Winter camp. DNOW. Fall retreat. Convention. Conference.

Depending on your context, denomination, or church it may have a unique name, but let’s think about weekend retreat as:

An unforgettable experience designed to strengthen relationships and catalyze spiritual development.

Now that’s a lot to accomplish in a short amount of time, but the advantage of weekend retreat is that you have concentrated time­–that if used well–can yield significant effects over the long haul.

So, how do you deliver on this kind of event? Here are 3 ways to prepare for this kind of weekend retreat and then 3 ways an event like this can shape the culture of your youth ministry.

3 Ways To Plan For the best Weekend Retreat Ever

1. Equip your volunteers.

We talk about this a lot at Orange, but when it comes to events like retreats and camps, there may be no better time to invest in the development of your volunteers.

Training can go a long way for both the event and for your volunteer culture.

I don’t often suggest a lot of in-person volunteer trainings, but it’s amazing how solid attendance can be before SGLs are about to be locked in a cabin or house with 10-12 teenagers whose lives depend on them.

So since you have a captive audience, you might as well capitalize on the opportunity.

But what should the training cover?

Of course, it’s important to cover logistics and high-level details of your event. However, most of that information can be sent in an email or communicated by SGL coaches (if you don’t know what a coach is, check out this blog post.)

What if you took the hour or two that you have for training and chose to cast vision around the importance of time spent together and tactical advice for leading meaningful conversations?

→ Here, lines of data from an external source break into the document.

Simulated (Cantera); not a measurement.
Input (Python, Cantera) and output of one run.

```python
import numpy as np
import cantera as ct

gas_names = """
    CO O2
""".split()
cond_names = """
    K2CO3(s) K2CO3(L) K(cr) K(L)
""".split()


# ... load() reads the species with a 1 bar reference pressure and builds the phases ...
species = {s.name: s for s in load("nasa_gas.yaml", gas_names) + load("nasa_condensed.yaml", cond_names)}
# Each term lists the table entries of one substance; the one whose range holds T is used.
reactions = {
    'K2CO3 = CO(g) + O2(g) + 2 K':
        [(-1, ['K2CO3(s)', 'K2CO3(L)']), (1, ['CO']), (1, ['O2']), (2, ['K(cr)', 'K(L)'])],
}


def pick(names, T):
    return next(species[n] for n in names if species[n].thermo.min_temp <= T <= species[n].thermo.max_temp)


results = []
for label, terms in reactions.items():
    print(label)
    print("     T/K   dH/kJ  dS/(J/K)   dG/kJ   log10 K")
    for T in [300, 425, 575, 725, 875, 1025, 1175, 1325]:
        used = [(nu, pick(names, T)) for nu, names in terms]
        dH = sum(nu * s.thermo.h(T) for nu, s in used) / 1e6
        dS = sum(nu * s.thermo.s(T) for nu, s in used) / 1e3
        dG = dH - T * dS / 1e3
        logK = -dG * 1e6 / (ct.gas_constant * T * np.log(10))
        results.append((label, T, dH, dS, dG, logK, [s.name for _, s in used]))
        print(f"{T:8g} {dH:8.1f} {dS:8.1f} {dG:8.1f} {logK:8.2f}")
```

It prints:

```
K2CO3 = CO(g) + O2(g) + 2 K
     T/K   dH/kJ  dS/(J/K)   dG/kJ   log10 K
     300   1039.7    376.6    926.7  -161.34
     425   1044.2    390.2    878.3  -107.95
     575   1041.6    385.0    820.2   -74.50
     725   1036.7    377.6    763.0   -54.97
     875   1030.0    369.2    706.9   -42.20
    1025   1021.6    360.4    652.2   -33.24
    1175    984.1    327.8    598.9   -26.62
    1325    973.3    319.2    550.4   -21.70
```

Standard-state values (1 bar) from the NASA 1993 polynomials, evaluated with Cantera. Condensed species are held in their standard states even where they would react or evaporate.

Your training can become an environment to equip leaders for the crucial conversations that come up at a retreat (3 Hurts, next steps, relational breakthrough) but it can also be a place to cast vision for the importance of the long-game you’re asking SGLs to play in your ministry.

  • Communicate the number of hours they will have at retreat with their group and compare it to the number of hours they have in a typical school year of SG time.
  • Thank them for giving their weekend to faith and future of the next generation and cast vision for where this Weekend Retreat fits into the overall strategy of small groups and relational discipleship.
  • Equip them with practical tools for navigating difficult conversations, creating psychological safety within their group, and connecting with their few.
  • Set the tone spiritually for them by creating space for silence, prayer, and worship (take some time during your training to practice a spiritual habit or two and remind leaders that they set the tone for student’s own practices during the weekend and beyond). 

Training can be so much more than information.

If you want to make the most of your Weekend Retreat, start by equipping your volunteers for the short-term win of Retreat and the long-game of youth ministry.

2. Make it all about relationships.

I’m going to suggest ONE thing as the primary focus of a successful Weekend Retreat: relationships!

No, the goal is not for Church Chads in your group to come home with as many phone numbers as possible. I’m talking about deepening and cultivating healthy, meaningful relationships in the context of your small groups and youth ministry.

This is why everything that makes it into your programming and schedule for the weekend should point to small groups being the priority.

  • Talks should be meant to set up great small-group conversations.
  • Free time, service projects, and activities should be group-centric, not just for individuals or curb appeal.
  • The schedule should give adequate time outside of the large group space for groups to hang-out, talk, share meals together, and bond.

Everything about your weekend retreat can be focused on groups. Even a stage game involving one person can be turned into a group prize for the winner! (Think snack basket for the group to the person who wins head, shoulders, knees, cup.)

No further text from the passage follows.